Reading only 'm' entries in a 'n x m' matrix

Question

Given two dimensional k x ((26^k)-1) array, containing every possible string of capital letters of length k , except one of them. How can we know the missing string while reading only theta(26^k) entries of the array, and not theta(kx (26^k)) entries?

We have thought of using 'k' pointers for all the 26^k columns, but it will still be the same as looking kx 26^k entries, we also considered checking for a[:0], a[:1], a[:2], . . . a[:(26^k)-1] but it is still the same as looking for kx 26^k values as slicing also counts as looking at those entries.

Answer 1

Here's one of the ways to do it in Θ(26^k) time complexity by using an additional O(26^k) space.
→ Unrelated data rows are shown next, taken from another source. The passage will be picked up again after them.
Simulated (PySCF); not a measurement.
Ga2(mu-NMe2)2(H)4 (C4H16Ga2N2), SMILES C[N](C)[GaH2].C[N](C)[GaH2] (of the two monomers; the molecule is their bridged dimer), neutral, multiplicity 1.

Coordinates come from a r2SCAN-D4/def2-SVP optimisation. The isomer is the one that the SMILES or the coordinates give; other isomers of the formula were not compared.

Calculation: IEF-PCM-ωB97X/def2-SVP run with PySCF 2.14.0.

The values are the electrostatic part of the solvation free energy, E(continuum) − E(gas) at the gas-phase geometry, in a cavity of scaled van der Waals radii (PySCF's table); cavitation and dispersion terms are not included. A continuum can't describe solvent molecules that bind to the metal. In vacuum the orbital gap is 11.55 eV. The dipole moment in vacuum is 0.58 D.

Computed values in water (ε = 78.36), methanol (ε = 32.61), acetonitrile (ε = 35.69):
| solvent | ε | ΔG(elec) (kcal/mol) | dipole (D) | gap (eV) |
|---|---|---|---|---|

Let's look at the intuition first -

1. Each row of the matrix would have (26^k)-1 entries. In the first row, all letters would have the same frequency except one whose frequency would be one lesser than the other 25. This letter would be the first letter of our missing string.
2. Now we already know the first letter of our missing string, so for the second row, we don't need to look at all the entries and instead, we can look at the 25*26^(k-1) cols for which the corresponding first-row value was the missing letter.(but now in order to know which cols to look into we would need to store those cols somewhere else using additional space). And we would only have to look into 26^(k-1) - 1 entries in the second row.
3. For a given row, we can count the frequency of letters in given entries in the O(no. of entries) and constant space(26 letters). Once we know the missing letter in a given row, we can go through the row again and store indices of all the cols for which the letter is the missing letter and store those indices in a separate array using additional space O(26^(k-1-i)) for ith row.
4. On subsequent rows, we only visit the cols which are maintained in our previous row's array which contains indices of cols for which the letter was the missing letter. eg for the 3rd row, we can do away with looking at just 26^(k-2) - 1 entries for indices which we stored in our array when we looked at 2nd row.

So the total no. of entries we would have to look at in each row(after summing up the geometric series) would be -

sum{(26 - 1), (26^2 - 1), (26^3 - 1) ... (26^k -1)} = (26*(1 - (26^k))/(1-26) - k

which is Θ(26^k) time and space complexity.